True but ships and crews with the equipment to do the repairs are limited. It's possible to overwhelm the repair capacities. Also, it takes time to physically travel between cuts so while cuts in the Baltic might take a week or two to fix, a cut in the Atlantic and one in the Baltic may take a week or two just for travel.
If someone will try to overwhelm the repair capacities for integral communications, they'll be dealt with like pirates - simply sunk and be done with.
As if they know which ship did this…
They already know. The captain will probably end up in prison for a long time, and company which owns the ship will pay for the deliberate damage. Would be good too if they can crack who from the crew works for Russian saboteurs besides the captain. Unlikely it's just one person.
Crazy that you can splice optical cable..
They actually have very cool devices that will automatically align and fuse two fibers and estimate the loss of the bond.

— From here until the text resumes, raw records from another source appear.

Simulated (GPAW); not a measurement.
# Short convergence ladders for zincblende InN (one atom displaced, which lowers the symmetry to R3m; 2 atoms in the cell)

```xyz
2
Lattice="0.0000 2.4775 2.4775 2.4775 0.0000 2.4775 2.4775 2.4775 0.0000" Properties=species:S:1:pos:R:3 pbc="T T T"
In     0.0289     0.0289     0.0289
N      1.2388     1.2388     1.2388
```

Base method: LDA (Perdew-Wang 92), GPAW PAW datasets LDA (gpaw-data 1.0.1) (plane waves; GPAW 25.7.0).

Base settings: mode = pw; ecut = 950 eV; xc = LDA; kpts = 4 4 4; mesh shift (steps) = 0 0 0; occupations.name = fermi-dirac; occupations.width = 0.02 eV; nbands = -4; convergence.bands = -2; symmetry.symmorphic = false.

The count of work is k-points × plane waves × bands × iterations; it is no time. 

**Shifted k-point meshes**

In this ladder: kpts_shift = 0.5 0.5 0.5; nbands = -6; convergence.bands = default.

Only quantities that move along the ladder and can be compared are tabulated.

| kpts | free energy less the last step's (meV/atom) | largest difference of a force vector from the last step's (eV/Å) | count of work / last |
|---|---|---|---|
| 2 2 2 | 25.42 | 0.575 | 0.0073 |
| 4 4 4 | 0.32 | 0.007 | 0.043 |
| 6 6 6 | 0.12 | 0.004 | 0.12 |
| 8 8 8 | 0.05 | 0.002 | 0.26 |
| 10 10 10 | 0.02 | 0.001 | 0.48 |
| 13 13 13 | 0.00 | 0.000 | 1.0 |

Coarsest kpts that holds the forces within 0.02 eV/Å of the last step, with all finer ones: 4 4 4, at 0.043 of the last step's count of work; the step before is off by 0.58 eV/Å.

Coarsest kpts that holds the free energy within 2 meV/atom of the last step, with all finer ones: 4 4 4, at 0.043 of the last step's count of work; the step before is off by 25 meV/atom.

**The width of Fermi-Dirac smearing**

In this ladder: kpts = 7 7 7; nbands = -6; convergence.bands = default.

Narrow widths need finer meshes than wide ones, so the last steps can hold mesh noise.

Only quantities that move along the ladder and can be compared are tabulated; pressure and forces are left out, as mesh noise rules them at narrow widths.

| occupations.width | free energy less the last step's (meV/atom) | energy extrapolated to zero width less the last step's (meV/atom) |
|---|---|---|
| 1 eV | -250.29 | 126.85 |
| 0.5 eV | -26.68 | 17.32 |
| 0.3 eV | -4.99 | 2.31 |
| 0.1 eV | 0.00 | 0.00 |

https://www.youtube.com/watch?v=JP_C0XLLyR0

how much do one of those bad boys cost?
The cheapest ones are surprisingly cheap at less than $1,000 and the highest end ones are $10,000
Today, we're going to talk to John Owens and learn about the process of splicing fiber: https://www.youtube.com/watch?v=1zN20ZVInfU
I mean… they get terminated somehow, right?
True, but splicing without leaving behind a powered repeater is different from the final termination with active electronics on the end.

It's pretty cool tech

I’m saying you can terminate cleanly without needing a repeater.

To be clear, I’m saying to terminate each end of the cut cable to a terminating device that continues the flow of light, not just the termination at the beginning/end of the line. Sorry if that wasn’t obvious.

Why is it crazy? It's been done since there has been optical cable.